What do you say when you smash your thumb with a hammer? No, really... Apparently 99% of all English speakers drop an 'f bomb'. The other 1% are lying.
I'm one of the 99%. There is just something about the word 'fuck' (there, I've said it) that seems to simultaneously reduce pain and quash rage while allowing one to announce to the world that, 'Yes, here I am, doing DIY, mutilating myself in the process, and do I get any bleedin' thanks for it!?'
I even curse when I'm not hitting myself with heavy objects. I swear when I'm sad. I swear when I'm feeling reflective, or mildly amused or enraged or really, really happy. And I've taught my kids to swear. I've never sat them down and said, 'Now, kids, today we're starting with 'damn' and we'll see how we get on with it for a few days before tackling 'shit'...' and I'm not particularly proud of it, but there it is. I knew I was a good teacher when my eldest daughter, aged 3 at the time, came barreling out of the house, curls bouncing, innocence embodied, as I was packing my mother's suitcase into the car for her flight home, screaming, 'Oh fuck! Don't go! I forgot to give Grandma a goodbye kiss!' Needless to say, my mother was less than impressed (though she was touched by the urgency that only a 3 year old can bring to sweet parting) and swore (natch) to jack-in the cursing, swearing and muttering of oaths for good. I lasted about a week.
All of the above is a fairly round about way of drawing your attention to this posting via Melissa Hill on the Irish Crime Fiction Facebook page: http://crimebeat.bookslive.co.za/blog/2012/02/16/crime-beat-foul-language-in-sa-crime-fiction-is-it-fing-necessary/ .

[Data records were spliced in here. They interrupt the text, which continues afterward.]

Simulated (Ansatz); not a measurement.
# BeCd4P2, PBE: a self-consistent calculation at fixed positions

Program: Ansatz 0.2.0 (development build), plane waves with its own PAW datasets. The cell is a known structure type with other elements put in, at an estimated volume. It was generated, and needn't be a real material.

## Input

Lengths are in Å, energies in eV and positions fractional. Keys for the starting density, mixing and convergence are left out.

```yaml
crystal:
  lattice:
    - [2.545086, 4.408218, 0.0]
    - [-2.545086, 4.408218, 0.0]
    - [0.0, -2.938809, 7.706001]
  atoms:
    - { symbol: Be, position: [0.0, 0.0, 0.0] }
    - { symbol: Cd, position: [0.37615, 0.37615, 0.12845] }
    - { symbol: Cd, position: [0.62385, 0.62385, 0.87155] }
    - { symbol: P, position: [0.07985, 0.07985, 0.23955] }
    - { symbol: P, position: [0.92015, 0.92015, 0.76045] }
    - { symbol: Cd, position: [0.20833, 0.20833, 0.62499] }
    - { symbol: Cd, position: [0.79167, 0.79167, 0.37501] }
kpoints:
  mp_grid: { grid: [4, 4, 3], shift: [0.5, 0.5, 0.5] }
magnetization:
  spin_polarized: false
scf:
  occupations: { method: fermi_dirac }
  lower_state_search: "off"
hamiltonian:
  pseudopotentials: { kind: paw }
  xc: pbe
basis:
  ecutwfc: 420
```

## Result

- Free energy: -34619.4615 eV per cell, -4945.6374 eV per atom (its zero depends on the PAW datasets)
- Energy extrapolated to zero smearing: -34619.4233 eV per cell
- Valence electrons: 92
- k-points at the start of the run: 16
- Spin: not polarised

This, in turn, led me to the originating post, here: http://www.thecrimefactory.com/2012/01/guest-blog-warning-contains-language/. They are both well observed and of interest to readers and writers alike.
Both of them got me thinking about the use of foul language in crime fiction and how I use it in my own writing. My agent, Jonathan Williams, a fine editor as well as agent, has told me more than once that there is too much of it in the early drafts of my work. He doesn't object, I must stress, to the foulness of it, but much more to how repetitious it appears on the page. In each of the four novels of mine he has represented, two historical, two contemporary, he has made this point and in each one, I have gone back and judiciously cut hundreds of swear words, virtually all of it from dialogue.
Which brings me to how and why I use cursing in my writing and the simple answer is this: I use it in dialogue because it is how the characters I am writing about speak. That's it. How and why. Writing dialogue is a mysterious (cheesy word choice, mysterious, I know, but allow it for now, please...) process. I find it to be automatic, a subconscious listening to the characters; almost as if I'm transcribing words as they are spoken, an eavesdropping of a kind. I'll write more about dialogue in some future post because it is something profound, (and profoundly difficult to describe) wonderful, and yes, mysterious, but for our purposes here, I'll say simply that when I'm writing, and listening to my characters speak, and I hear them curse, then by fuck, that's what I write because that's what they said. First draft writing is like this or it should be, fingers flying, a document detailing voices and movements impelled by the subconscious mind and moderated by the conscious one.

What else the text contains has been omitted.